George Bernard Shaw, in "Major Barbara" argued there is no such thing as "dirty money" or "clean money" in a capitalist society. Even the Salvation Army is supported by contributions from weapons manufacturers. Each part of society is interdependent.
But Bernie Sanders has stung Hillary Clinton with his focus on her speaking fees from Goldman Sachs, reputed bad guys in the financial crisis. And, remarkably, she has had no good answer; despite all her resources, her answers have ranged from the lame to the tone deaf.
Paul Waldman, writing in a Washington Post blog, recently offered the best answer to the question of why Hillary Clinton accepted so much money from Goldman Sachs, which essentially was an embrace of the cynicism endemic to members of the political class. What you have to do is allow your audience backstage, and simply reveal your underlying disrespect for the very people who give you money; you bite the hand who feeds you.

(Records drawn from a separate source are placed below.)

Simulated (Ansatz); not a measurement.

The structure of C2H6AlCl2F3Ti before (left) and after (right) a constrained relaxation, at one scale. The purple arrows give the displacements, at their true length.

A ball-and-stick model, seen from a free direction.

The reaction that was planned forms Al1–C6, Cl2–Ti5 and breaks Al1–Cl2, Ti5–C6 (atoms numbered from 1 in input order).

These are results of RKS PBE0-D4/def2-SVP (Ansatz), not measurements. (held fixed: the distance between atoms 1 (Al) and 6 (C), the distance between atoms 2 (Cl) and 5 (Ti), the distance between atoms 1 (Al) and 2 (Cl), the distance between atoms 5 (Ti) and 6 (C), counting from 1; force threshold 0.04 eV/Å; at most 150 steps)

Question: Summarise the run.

You have to "dis" these people. You have to tell the blue collar audience what twits these rich benefactors really are. You have to tell the truth. "They gave me money because I am famous and I have been important and if I win the Presidency, I will be even more important, so they want to put a picture of themselves shaking my hand on their 'brag wall,' and they want to be able to tell their buddies on the golf course what they told Hillary at dinner, so they think they've bought a celebrity buddy, but of course, they have not." Or words to that effect.
And the truth is, if any of your had a chance to make money this easily, you'd do it too. Grip and grin, take the money and run.
Of course, to reveal all this is risky, because to say all this is to throw your contributors under the bus. Saying this might best be said by others, by journalists and bloggers (like me) or surrogates to have the public trust, like Barney Frank.
What you are saying to your audiences in the 99% is that you have played the 1% for suckers, because you took their money without really loving them. In a sense, you are playing the role of the lady of easy virtue: Pay me, and I'll be seen on your arm, I'll eat dinner with you, I'll drink your wine, but although I may accommodate you, my heart is elsewhere and I think you are repugnant. You are saying you were insincere with these rich people, but now you are being open with the masses. The joke's on them.
This is a very tough dance to pull off, but Hillary must find a way to do it. If she has any real friends, they will spend a lot of time helping her.
She was very smart and canny to hit Bernie at his strength: You are just so pure, you do not accept that anyone else is as pure as you; nobody measures up to your standards, not even Paul Wellstone, who, inexplicably, voted for DOMA. Certainly not President Obama, who took Wall Street money.
But including Mr. Obama in that retort was not adroit: Plenty of liberal Democrats, most especially Elizabeth Warren, have been disappointed and bewildered by Mr. Obama's failure to jail any Wall Street executive for his role in the financial disaster of 2008.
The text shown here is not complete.